For her, and many others, thinking in a visual and story-like way enhances the learning process, helping to recall specific facts and explanations.

Ireland is now part of a growing movement of “information visualizers”, some of whom have been commissioned to “live scribe” at academic conferences to provide more aesthetic recordings of the meeting. Others, meanwhile, have been employed by companies such as Disney to “visually play” with ideas for how they want projects to turn out.

For students wanting to make use of Ireland’s doodle technique, Louise Mayor, features editor at Physics World, explains in her accompanying article that in order for it to be successful, they must try it themselves and not rely on the visualizations of others.

“Everyone’s brain contains different memories and associations, so the best way to take advantage of these techniques is to do them yourself – because when you convert the information you’re trying to learn into images, associations and analogies, you are forced to relate them to the images and concepts already stored in your mind,” Mayor writes.

Feynman would probably have been impressed by Ireland’s creation, he himself being an innovative educator who brought physics to life through his lectures.
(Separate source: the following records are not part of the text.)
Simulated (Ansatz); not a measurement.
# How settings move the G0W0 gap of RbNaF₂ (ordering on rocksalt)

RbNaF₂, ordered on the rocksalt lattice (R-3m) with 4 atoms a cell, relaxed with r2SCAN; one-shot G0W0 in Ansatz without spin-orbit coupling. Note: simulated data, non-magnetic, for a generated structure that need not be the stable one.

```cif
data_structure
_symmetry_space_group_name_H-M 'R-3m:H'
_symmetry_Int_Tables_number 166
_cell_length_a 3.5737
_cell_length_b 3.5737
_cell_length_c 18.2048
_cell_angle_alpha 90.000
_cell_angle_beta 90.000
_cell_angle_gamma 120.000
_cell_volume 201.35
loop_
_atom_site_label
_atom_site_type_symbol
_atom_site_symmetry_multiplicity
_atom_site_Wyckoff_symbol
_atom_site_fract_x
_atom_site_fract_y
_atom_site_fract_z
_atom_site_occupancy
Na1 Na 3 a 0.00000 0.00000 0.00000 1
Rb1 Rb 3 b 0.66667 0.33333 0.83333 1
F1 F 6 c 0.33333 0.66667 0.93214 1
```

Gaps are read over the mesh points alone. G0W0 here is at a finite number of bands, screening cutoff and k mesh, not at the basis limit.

In another article appearing in this special issue of Physics World, Robert P Crease, a professor in the department of philosophy at Stony Brook University, gives his opinion on why physicists still find Feynman's famous three-volume Lectures on Physics so useful more than half a century after they were published.

The strength of the Lectures, Crease writes, is their conceptual sophistication and ability to draw imaginative connections between topics in physics, which is exactly why undergraduates find them challenging, as they need to understand the topics first. It is for these reasons that Crease believes the Lectures actually turned out to be more useful for teachers.